Gandil would go on to become the ring leader of the infamous “Black Sox” scandal in 1919.

In his last regular season game for the Sox, he’d go 3 for 4 in a loss to Detroit. In that tainted World Series, Gandil would hit .233 with a triple and five RBI’s. Perhaps sensing what was coming he retired after the World Series loss to the Reds.

In 1910 he actually started his career with the White Sox playing 77 games but after only hitting .193 he was sold to Montreal of the Eastern League.

 

February 25, 1946 - The White Sox created what is regarded as the first media guide, handed out to beat writers.

Now, clearly there were programs and even media guides published before 1946, even by the White Sox themselves. However, those were often (always?) Spring Training and/or player rosters-only. The guide, written by Marsh Samuel and running 17 pages, actually just triggered a deeper, more interesting story ... that the White Sox were once forerunners of the metrics revolution!

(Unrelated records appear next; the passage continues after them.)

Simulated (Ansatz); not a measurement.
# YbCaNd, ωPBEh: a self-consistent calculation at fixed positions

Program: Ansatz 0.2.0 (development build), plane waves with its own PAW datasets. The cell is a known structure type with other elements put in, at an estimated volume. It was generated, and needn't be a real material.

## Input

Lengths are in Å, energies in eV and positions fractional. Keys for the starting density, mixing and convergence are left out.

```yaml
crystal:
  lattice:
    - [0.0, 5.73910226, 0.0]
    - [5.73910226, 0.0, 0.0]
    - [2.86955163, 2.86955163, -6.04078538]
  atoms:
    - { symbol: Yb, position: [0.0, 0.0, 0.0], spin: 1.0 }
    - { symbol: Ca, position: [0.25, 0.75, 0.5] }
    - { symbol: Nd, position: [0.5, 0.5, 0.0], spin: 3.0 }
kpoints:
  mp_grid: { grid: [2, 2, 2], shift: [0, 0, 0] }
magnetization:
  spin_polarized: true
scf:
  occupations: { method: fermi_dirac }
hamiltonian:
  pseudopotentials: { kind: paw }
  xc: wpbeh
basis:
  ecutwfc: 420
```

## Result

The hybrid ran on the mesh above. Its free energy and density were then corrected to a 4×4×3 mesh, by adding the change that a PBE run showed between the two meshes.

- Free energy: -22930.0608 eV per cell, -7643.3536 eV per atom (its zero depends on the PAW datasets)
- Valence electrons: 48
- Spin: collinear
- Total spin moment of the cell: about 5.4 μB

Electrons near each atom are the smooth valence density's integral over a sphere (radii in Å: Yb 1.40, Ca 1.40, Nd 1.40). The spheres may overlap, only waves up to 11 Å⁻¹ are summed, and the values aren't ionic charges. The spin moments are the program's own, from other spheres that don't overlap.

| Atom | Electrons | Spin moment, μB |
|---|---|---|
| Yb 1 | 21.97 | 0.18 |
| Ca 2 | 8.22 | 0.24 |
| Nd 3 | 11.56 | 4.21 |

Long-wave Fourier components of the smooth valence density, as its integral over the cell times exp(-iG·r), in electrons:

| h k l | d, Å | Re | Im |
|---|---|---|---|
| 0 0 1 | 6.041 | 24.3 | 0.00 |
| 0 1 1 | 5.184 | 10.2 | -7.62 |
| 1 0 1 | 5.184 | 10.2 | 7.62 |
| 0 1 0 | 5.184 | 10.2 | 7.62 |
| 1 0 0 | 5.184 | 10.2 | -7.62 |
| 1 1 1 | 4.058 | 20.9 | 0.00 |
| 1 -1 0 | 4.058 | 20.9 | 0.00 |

According to researcher Alan Kornspan at Cleveland State, beginning in 1946 and following in the footsteps of some other innovative figures (Branch Rickey, for one), Samuel began tracking advanced statistics, likely of his own creation but resembling some of what we see in the metrics world today. Cleveland owner Bill Veeck got wind of what Samuel was doing — and hired him away.

At that point, Sox successor Ward Stevens took the reins and continued the work, which was still merely siloed in the P.R. department — not player evaluation. However, once Frank Lane was hired as G.M. he added Earl Flora as both publicity director but also statistician. Lane’s pet stat, tracked as a child rooting for the Cincinnati Reds, was RBI with RISP. Under Lane’s direction, Flora started tracking reach percentage (i.e. on-base percentage), base runs (both bases advanced by runners, as well as bases a batter’s hit moved runners) and GWRBI. In fact, Lane felt so strongly that RBIs were an overblown stat that he created his own offshoot: OBR (opportunities to bat in runs), the percentage of time batters drove in RISP.

Flora eventually returned to sports editing, to be replaced by future White Sox G.M. Ed Short, a tireless worker who drove statistical analysis on the South Side to new heights.